It’s Valentine’s Day.
Having the right financial chemistry is as important as the personal chemistry between couples which can lead to a long-lasting relationship. When both partners are financially independent, it is vital to consider common financial goals in your financial planning strategy.
Other than having the sensitive money talk that establishes a good understanding between partners, a financial guide for couples can also always help kickstart the process.
Your financial guide for couples covers all the key financial planning stages.
1. Be Prudent in your Money Management
Having two earning members in one family can lead to unplanned and reckless spending. Always be cognizant that increasing your family by a single member also leads to a rise in household spending. If you plan to start a family soon, you need to manage your money smartly, as a baby will significantly add to your monthly budget.
You may choose to curb your investments to pay for these expenses. However, that’s not a smart way to go about it, as it will impact your long-term savings and financial future. In our financial guide for couples, we suggest cutting down on personal expenses, such as luxury items that you can do without for the time being.
When you start the financial planning process, it will involve a ton of decision-making. You must take baby steps but remain committed to the plan.
2. Build Your Emergency Corpus
Any smart couple will always contribute funds from their income towards an emergency corpus that can be liquidated quickly. Ideally, you should have anywhere between 6 months to a year’s expenses in your emergency corpus.
As per our financial guide for couples, it is best to start planning on building a stronger emergency corpus well in advance. This is because you may encounter unforeseen expenditures you probably did not anticipate when you were single.
This also makes sense because your monthly expenditures will have increased. Therefore, the total emergency fund amount automatically goes up by calculating a year’s expenses.
Moreover, your financial planning should account for an even bigger emergency corpus if you decide to take a sabbatical after getting married.
3. Start Investing in New Goals
Converting your single status to that of a couple in a relationship can change the overall focus of your financial goals. Priorities change, and you need to set new life goals that will cater to your family’s needs in the future.
Our financial guide for couples recommends charting out every stage of your life as a couple and aligning the financial goals along the route. For example, you would want to ensure that you have enough funds for a downpayment on your first home in 3 years’ time post getting married. Generally, the downpayment to a home in a metropolitan city can be quite high. This means you need access to the funds at that very stage of your life and hence have a financial goal that matures at a specific time.
To ensure that you can meet these key financial life goals, investing in various short and long-term investment policies or SIPs would be the smart thing to do as a couple. As you go ahead with your investment, consider a 10% inflation which should cover you against higher costs in the future.
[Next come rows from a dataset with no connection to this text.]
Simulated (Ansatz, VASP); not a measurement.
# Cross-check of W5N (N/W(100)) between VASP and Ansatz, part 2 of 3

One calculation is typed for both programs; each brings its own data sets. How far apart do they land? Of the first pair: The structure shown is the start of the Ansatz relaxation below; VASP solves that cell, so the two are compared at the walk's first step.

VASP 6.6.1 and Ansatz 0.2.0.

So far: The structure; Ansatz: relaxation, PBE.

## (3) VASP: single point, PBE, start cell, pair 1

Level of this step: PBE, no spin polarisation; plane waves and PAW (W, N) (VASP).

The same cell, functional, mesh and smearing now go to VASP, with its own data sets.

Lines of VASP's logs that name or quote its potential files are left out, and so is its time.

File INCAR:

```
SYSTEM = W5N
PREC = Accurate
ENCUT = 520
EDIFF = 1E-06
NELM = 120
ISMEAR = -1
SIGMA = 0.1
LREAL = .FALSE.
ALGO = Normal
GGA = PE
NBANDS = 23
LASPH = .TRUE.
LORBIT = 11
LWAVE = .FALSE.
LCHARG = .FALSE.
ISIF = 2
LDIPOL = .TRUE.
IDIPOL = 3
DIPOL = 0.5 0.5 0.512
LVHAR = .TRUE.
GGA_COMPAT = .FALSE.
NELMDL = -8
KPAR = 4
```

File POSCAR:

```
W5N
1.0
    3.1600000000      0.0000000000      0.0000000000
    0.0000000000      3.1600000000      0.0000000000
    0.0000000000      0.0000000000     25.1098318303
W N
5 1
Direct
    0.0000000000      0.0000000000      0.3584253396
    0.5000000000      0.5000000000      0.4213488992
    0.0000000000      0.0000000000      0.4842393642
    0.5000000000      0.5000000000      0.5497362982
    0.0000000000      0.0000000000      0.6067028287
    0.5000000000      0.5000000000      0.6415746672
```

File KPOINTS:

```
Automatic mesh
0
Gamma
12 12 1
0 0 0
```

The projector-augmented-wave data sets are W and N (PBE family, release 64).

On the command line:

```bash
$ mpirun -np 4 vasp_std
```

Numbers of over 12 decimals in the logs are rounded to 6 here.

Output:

4. Boost Your Term Life Cover
Term life cover is a form of insurance that many couples opt for today. This offers insurance for your loved ones at an affordable cost in your absence.
You may have already purchased a term life cover before you entered a relationship with your partner. However, since it was done when you were single, it will be only enough to take care of the obligations and liabilities in your pre-couple stage.
As a couple, the expenses increase, so you must consider topping up your term life cover to take care of the entire family’s financial needs when you are not there.
In our financial guide for couples, we suggest that you simply calculate the difference between your current coverage and what you need to have. You can fill in the gap by purchasing a second plan.
5. Plan Out Your Estate:
Even if you have just started out with your financial planning journey and think there is really no estate to plan for as a couple, you could not be more wrong. Any asset of significant value that you and your partner own, including a home, car, jewelry, current and savings bank accounts, fixed deposits, and investments, is part of your estate.
As per our financial guide for couples, we encourage them to include estate planning as a part of their overall financial planning process right from the moment they start accumulating these assets. All you need to do is to list out the beneficiaries that will help identify the owners in the event of your untimely demise.
Starting your journey as a couple in any relationship requires effort, patience, and money. With our financial guide for couples, you can ensure that your financial future is secure. That’s the best gift that any partner can give on Valentine’s Day.
What is the best way for couples to start saving?
A systematic approach to savings is the way to save for couples. Save 10% of your monthly earnings and let it accrue interest over time.
How often should you track your financial plan?
Ideally, you should track and monitor your financial plan and goals as a couple every year.
What should you do if you have a lot of debt?
Smartly managing existing debt is an important part of financial planning as a couple otherwise, there will not be any savings left when the month ends.